As Halloween passes, the holiday season approaches bringing sparkling lights, extravagant meals and festive spirits.  In the span of just three months, many celebrate holidays such as Thanksgiving, Hanukkah and Christmas, which fill the air with  holiday spirit and traditions. A common tradition is seeing an annual dance performance of  “The Nutcracker.”

The story of “The Nutcracker” takes place on Christmas day and follows Clara, a young girl, who dreams about a Nutcracker and his victorious battle against the Mouse King. The Nutcracker’s  defeat of the mouse breaks an ancient spell, and he transforms into a prince. Throughout the rest of the performance, Clara and the Nutcracker Prince travel through many different realms, such as the Land Of Sweets, and meet a variety of different people throughout their journey. The play concludes with a final dance in which Clara and the Nutcracker bid each other farewell.

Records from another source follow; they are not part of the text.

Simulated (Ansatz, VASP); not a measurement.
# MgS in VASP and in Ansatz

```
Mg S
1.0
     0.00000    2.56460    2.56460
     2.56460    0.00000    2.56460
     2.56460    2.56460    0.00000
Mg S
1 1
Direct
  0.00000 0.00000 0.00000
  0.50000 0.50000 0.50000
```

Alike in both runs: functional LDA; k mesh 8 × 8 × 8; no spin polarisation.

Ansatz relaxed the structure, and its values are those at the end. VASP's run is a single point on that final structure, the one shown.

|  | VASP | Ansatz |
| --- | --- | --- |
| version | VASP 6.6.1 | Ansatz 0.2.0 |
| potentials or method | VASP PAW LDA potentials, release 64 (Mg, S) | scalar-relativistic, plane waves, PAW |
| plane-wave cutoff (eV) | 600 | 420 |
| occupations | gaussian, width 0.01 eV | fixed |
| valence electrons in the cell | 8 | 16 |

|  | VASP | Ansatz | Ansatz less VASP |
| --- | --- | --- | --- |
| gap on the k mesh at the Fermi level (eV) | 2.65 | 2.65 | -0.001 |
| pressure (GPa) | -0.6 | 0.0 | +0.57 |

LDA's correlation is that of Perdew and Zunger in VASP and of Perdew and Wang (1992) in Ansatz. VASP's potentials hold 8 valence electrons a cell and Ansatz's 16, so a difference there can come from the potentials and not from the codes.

Around the world, dance studios create their own versions of this popular and timeless performance, putting their unique spins on the story. Pacific Ballet Academy is a

local dance studio that does exactly this. This year marks the 28th anniversary of their rendition of “The Nutcracker,” which will be performed at the Mountain View Center for the Performing Arts on Nov. 23 at 6 p.m., Nov. 24 at 1 and 6 p.m., and Nov. 25 at 12:30 and 4 p.m.

This year, two Paly students are starring in the Pacific Ballet Academy production: senior Sabrina McDowell will be playing Clara and senior Nicole Adamson will be performing as the Sugar Plum Fairy.

While dancers such as McDowell and Adamson’s performances may seem flawless, the majority of the work they put in takes place before the show. In order to prepare for their shows, dancers attend classes up to four times a week. They also spend an extra two hours after classes rehearsing for the performances three times a week. Because the dancers have to balance dance with school and college applications, their busy schedules create difficulties during Nutcracker season, according to McDowell.

“One of my biggest challenges during Nutcracker season is time management. Since October, I have been going to the studio four to six days a week, up to 16 hours a week. On days that I don’t have rehearsal, I am still quite busy because I have to get ahead in school.”

Senior Sabrina McDowell

Despite the hours spent in the studio preparing for “The Nutcracker” performances, the amount of time dancers spend rehearsing is one of the many ways they get to know one another.

“The busy schedule brings everyone closer together, and Nutcracker season is when most people make new friends,” McDowell said. “This is especially true during dress rehearsals, which, due to their run-through like nature, include more down time than most.”

Outside of rehearsals, the cast has other opportunities to bond in Nutcracker season. For example, the cast participates in an annual Secret Santa event.

“Everyone writes down five food items they want on a list and we exchange the slips, so it’s kind of like a Secret Santa, but you get food. We do that every year with Nutcracker, so eating lots of junk food right before the show is a tradition.”

Senior Nicole Adamsom

Through all the various traditions, Rima and Marion Chaeff have been through it all — the two adult sisters have been directing “The Nutcracker” since they started performing it at the Pacific Ballet Academy. Marion Chaeff’s experience directing the show for 28 years has allowed her to work out all the details that go into putting a big production on like this.

“There are many areas to cover, including hundreds of costumes, sets, backdrops, music and someone to call the show, giving cues for all actions on stage, including lights and music,” Marion Chaeff said.

Along with dancers and props, costumes are one of the most important parts of the show, as they help transform the dancers into their characters.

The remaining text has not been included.